A document shared on the
nyc.gov reads that, “It is illegal for a person’s employer, coworkers, or housing provider such as landlords to use derogatory or offensive terms to intimidate, humiliate, or degrade people, including by using the term “illegal alien,” where its use is intended to demean, humiliate, or offend another person.”
:
The City of New York shared news of this on Twitter, “BREAKING: New York City has made it illegal to threaten to call ICE based on a discriminatory motive or to tell someone “go back to your country.” Hate has no place here.”
It was reported that those who violate this new law can be fined up to $250,000 per offense. The City Hall’s Commission on Human Right released a 29- page directive about the new law.
The document reads, “Alien’ — used in many laws to refer to a ‘noncitizen’ person — is a term that may carry negative connotations and dehumanize immigrants, marking them as ‘other.”
And another section of the memo reads, “The use of certain language, including ‘illegal alien’ and ‘illegals,’ with the intent to demean, humiliate, or offend a person or persons constitutes discrimination.”

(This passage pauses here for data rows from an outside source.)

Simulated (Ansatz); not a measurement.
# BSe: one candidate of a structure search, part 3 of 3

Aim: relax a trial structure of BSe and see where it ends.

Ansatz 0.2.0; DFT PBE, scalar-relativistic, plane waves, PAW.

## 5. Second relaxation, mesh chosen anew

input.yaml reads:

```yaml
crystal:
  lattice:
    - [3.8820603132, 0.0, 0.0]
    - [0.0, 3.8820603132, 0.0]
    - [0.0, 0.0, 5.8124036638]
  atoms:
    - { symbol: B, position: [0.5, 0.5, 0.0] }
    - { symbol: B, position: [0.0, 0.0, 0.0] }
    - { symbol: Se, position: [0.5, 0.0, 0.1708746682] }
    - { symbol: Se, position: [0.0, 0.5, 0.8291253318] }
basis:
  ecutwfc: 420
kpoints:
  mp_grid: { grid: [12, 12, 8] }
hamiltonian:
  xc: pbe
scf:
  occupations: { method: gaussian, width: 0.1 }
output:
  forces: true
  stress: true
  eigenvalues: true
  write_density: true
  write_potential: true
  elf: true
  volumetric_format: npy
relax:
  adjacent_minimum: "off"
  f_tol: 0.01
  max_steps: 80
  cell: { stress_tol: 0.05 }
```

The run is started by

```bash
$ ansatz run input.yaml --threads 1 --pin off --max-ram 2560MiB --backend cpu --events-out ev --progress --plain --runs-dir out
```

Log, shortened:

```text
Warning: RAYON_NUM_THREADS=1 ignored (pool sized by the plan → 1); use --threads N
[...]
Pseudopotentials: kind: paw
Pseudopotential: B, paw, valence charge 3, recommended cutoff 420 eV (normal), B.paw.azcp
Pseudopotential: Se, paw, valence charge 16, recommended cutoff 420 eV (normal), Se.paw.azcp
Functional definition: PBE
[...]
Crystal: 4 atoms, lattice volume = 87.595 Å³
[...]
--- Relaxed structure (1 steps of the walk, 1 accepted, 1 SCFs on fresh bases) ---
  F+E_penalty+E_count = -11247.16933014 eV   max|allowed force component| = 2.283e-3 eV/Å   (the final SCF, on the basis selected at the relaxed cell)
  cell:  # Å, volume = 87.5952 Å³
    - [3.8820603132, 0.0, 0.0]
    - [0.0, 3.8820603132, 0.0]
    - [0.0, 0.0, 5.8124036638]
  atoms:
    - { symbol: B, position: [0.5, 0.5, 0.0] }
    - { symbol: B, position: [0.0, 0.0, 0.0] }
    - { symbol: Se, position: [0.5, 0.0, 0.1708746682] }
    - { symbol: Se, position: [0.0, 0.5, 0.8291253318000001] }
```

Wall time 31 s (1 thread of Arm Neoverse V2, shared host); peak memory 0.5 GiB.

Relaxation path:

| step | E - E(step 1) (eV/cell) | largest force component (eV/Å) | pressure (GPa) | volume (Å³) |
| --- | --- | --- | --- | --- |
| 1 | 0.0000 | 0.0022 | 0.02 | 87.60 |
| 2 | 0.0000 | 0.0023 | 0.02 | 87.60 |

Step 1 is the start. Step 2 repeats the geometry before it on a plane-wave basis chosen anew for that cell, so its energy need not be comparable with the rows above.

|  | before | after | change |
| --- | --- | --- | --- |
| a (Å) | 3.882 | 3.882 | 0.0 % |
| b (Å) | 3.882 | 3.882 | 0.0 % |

At the moment, four ongoing cases involve discrimination based on folks threatening to call to ICE in order to intimidate, harass, and threaten victims.
Carmelyn Malalis, the agency’s commissioner, told the New York Post that, “In the face of increasingly hostile national rhetoric, we will do everything in our power to make sure our treasured immigrant communities are able to live with dignity and respect, free of harassment and bias.”
And....
https://nypost.com/2019/09/26/city-bans-calling-someone-an-illegal-alien-out-of-hate/
https://www.americanthinker.com/blo...ds_illegal_alien_said_supposedly_in_hate.html
About the constitutionality of banning hate speech....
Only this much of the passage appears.